It is actually a serious question about what happens to your digital data when you die.

TechNewsDaily addresses the issue – How Do You Deal with the Data of the Dead?

AUSTIN, Texas — You are going to die. Probably not anytime soon, but you will. And when you finally enter the undiscovered country, you will leave behind a vast network of e-mails, tweets, Facebook updates, IM accounts and blog posts. The large amount of data that make up people’s digital identities persists from beyond the grave, posing complex problems for companies, lawmakers and individuals.

Dealing with “legacy data  will require a full-spectrum response from the public and private sectors, a panel of experts said here at the South by Southwest music, film and interactive conference. The panelists said individuals need to save their passwords for their loved ones, corporations need to have clearer terms about how employees’ family members can access data, and legislators need to pass new laws that create a legal infrastructure for accessing legacy data.

“I think we all understand now that digital technology is changing the way we live, but it’s also changing the way we die,” John Romano, author of “The Digital Beyond,” said during the forum, conducted Monday (March 14).  “We are all going to kick the bucket one day, and when we do, we’re going to leave a mountain of data.”

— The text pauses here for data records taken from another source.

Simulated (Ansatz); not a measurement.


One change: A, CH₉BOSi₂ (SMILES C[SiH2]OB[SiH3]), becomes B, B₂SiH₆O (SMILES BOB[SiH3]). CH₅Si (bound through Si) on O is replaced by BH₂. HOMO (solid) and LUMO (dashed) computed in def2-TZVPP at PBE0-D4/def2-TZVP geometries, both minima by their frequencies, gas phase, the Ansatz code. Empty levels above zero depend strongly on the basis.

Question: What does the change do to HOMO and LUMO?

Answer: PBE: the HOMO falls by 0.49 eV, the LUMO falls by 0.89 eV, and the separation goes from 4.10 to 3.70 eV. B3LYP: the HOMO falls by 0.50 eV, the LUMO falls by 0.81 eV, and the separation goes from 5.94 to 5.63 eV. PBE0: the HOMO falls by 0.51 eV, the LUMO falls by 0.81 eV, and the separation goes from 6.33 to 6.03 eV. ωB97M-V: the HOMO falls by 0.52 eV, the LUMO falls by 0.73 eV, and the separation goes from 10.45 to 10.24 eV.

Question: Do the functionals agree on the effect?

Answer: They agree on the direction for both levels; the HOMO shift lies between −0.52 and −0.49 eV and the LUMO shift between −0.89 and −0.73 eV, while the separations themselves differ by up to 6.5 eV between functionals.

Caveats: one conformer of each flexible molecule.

Right now, gaining access to the e-mails of deceased loved ones, or gaining control over their Facebook accounts, differs from every other form of postmortem claim an executor might encounter, said Daniel Greenwood, a consultant at CIVICS.com and a former lecturer of law and technology at MIT. Only Oklahoma, Connecticut and Rhode Island have laws ensuring the executor’s or relatives’ right to access the data of the deceased, Greenwood said. This means that companies in all of the other 47 states can bar loved ones from accessing their spouse’s or parent’s data.